As we heard readings from the three contenders for the Poetry Book Award, it struck me how singular and focused the act of writing a poem needs to be. Indeed, each author offered only the briefest of remarks on their craft while allowing the poetry to speak for them. Michael Mirolla, freelance editor and publisher of Guernica Editions, read from his collection At the End of the World. Hamilton literary icon John Terpstra recalled his attendance at the first Hamilton Literary Awards (he remarked that was back when the NDP were in government!) before reading from his collection Call Me Home. Finally, author Jaclyn Desforges who also wrote the picture book Why Are You So Quiet spoke of how her collection Danger Flower was written during her time as a new mom so she thanked the many babysitters who helped along the way.

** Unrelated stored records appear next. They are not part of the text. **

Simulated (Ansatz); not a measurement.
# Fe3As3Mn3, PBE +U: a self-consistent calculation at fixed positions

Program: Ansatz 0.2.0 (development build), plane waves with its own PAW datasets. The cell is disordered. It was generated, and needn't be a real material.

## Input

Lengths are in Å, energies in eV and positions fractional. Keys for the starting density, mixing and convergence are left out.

Speaking with the HAC’s Megan Divecha, I noted how exciting it was to see so many established authors alongside more than a few new faces. And that dynamic played out when the winners were announced. Jaclyn Desforge, part of the emerging generation of Hamilton’s literary scene, took home the Award for Poetry. By his own admission, Joe Ollmann has lost a lot of awards in the past but this evening was not one of them as he took home the Award for Fiction. And, finally, Denise Davy scored both the Non-Fiction and the Kerry Schooley Book Award and she thanked both Margaret and her publisher Noelle Allen at Wolsak & Wynn for helping to shepherd the book to life. As a capstone to an evening of celebrating storytelling in Hamilton, Davy said it best when she remarked that this city’s literary landscape is amazing… and is growing every year.
See you at next year’s awards.
Editor’s Note: As part of our values, it is noted that in addition to his role as a columnist for Beyond James, Stephen Near served as an adjudicator for the Kerry Schooley Book Award for the 29th Annual Hamilton Literary Awards.